TLmag: Let’s start off with how you first began. What was your motivation to become a product and interior designer?

Patrick Jouin (PJ): I got into product design because I thought it would provide a good base in which I could combine my drive and wish to draw day-in-day-out as well as my technological skills and knowledge. With a visual approach, I wanted to contribute and create products that had beauty and poetry within them. My interior architecture practice was unexpected; it was never something I actively set out to be doing. There, my practice revolves around a very genuine love for light, shadow, and how it interacts in space. More specifically, it came from my love for the void: for emptiness. When I see an empty space, I get excited by the endless possibilities that it contains.

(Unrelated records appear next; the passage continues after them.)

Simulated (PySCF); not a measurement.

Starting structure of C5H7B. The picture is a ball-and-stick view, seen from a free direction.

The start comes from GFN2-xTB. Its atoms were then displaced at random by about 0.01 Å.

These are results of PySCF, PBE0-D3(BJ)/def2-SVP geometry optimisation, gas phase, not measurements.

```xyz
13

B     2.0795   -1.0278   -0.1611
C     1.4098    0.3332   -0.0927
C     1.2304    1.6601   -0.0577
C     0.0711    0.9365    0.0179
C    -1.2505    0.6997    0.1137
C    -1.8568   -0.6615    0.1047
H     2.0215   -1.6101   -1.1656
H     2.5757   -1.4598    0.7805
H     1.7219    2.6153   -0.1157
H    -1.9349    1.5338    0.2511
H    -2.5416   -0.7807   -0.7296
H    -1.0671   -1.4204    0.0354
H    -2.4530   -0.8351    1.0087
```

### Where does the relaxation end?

TLmag: In your earlier designs there was more focus on using plastic and other modern materials, yet, in a lot of your more recent work, you seem to be using more natural materials, specifically wood. Why is that, do you think, and what drew you to work with wood as a material for expression?

PJ: I guess you could say that I’ve learnt that we need to be careful about using materials that are made out of such harmful compounds. Even though plastic is a fascinating material — because you can ask it to do whatever you want — there’s no denying how much pollution and damage it’s causing. I started using wood more as I began building interiors, and I’ve found that wood is such a great, natural alternative that’s on the other side of the ‘plastic’ spectrum. By working with wood through high-tech processes — like using specific types of glue or a CNC-machine — there are no limits to it. From building high-rises all the way down to creating an intricate teaspoon, it’s an incredible feeling to witness how limitless this material is – and it reminds me that I still have much work ahead of me. 

TLmag: Even when your work is not made out of natural materials, it seems like you are continually inspired by nature. Like the geometric design of the TAMU chair prototype, you revealed at Milan Design Week. Where did this fascination with nature come from, and what drives it to this day?

PJ: Because I work for humans, and we are, after all, a part of nature. Everything that I create and the people that interact with them is related to nature. It is an entity that produces impressive structures and offers us brilliant answers to our most researched questions. Its structures are efficient without being chaotic — it’s something we don’t truly understand, and I love it. I study its structures and solutions to dealing with constraints and see them as inspiration. I keep nature in the back of my mind as I try and resolve my design problems.

TLmag: How does the practice of keeping nature in the back of your mind come into play when it comes to creating sustainable design?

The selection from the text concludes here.